The two brothers wanted an education, but they knew their father would not be able to pay for it.

What to do?

They worked out a plan: they would toss a coin, and whoever won would go to Nuremburg and study at the academy, while the other one would stay behind to pay for it.

In four years, when the winner graduated, he would pay for the other one to attend the academy. In other words, their sacrifices would make each other’s education possible.

They decided to do the coin flip just after church one Sunday to see who would go first. 

Albrecht won and off he went to the academy; his brother stayed behind and went to work in the coal mines to pay for it. 

Albrecht became an outstanding student whose oil paintings, wood cuttings, and etchings became immediately famous.

Some of them survive to this day.

Albrecht completed his studies, returned to his little village where they held a huge feast for their favorite son.

At the end of the feast, he stood up and gave a wonderful toast to his brother who had sacrificed four years of toil to make what he had done possible and, he announced, now it was his brother’s turn to go to the academy.

When Albrecht looked up, his brother had tears streaming down his face, and was shaking his head and saying “No, no, no.”

When Albrecht went to his brother, his brother looked at him and said, “No, brother. I cannot go to Nuremberg.

It is too late for me. Look what four years in the mines have done to my hands.

The bones in every finger have been smashed at least once, and lately, I have been suffering from arthritis so badly in my right hand that I cannot even hold a glass to return your toast, much less make delicate lines on parchment or canvas with a pen or brush.

No, brother, for me it is too late.”

His sacrifice had cost him his opportunity, but his sacrifice gave us one of the greatest artists who ever lived.

Albrecht told the world the story of his brother’s sacrifices in what became his most famous painting, one you’ve all seen, called “Praying Hands.”

It is a painting of a pair of broken, arthritic hands raised in supplication to God.

It has inspired untold millions.

I cannot see it without seeing my mother’s hands, also arthritic from a lifetime spend in Lanett Mill.

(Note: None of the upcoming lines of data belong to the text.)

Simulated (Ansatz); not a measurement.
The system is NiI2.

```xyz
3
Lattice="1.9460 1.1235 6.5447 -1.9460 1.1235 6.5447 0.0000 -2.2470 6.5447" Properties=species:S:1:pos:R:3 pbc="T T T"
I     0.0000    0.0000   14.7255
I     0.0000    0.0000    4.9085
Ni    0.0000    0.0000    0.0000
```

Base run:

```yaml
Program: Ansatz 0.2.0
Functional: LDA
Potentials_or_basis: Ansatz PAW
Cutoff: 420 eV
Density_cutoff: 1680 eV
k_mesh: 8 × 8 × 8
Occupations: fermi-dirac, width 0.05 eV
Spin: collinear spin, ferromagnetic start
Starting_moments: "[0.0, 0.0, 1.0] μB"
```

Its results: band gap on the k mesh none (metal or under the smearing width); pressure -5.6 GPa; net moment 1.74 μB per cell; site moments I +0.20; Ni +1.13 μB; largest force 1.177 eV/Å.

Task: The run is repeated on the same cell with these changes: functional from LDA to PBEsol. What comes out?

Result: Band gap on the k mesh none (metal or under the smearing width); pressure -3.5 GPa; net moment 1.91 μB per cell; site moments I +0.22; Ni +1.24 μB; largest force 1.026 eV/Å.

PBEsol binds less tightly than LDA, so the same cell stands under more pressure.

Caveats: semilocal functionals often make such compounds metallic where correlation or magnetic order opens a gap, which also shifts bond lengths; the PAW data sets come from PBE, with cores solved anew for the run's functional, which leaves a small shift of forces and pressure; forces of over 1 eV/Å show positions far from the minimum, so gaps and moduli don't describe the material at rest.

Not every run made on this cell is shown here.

The brother who stayed behind may not have become a great artist, but his sacrifice caused one of the world’s greatest pieces of art.

Know that those of you who are sacrificing to care for your brothers and sisters in this hard time — especially those of you whose sacrifices seem to go unnoticed — are creating a legacy of love and caring that will never go away.

And know that those of us who are on the receiving end of those sacrifices have a debt to repay in turn by sacrificing for someone else.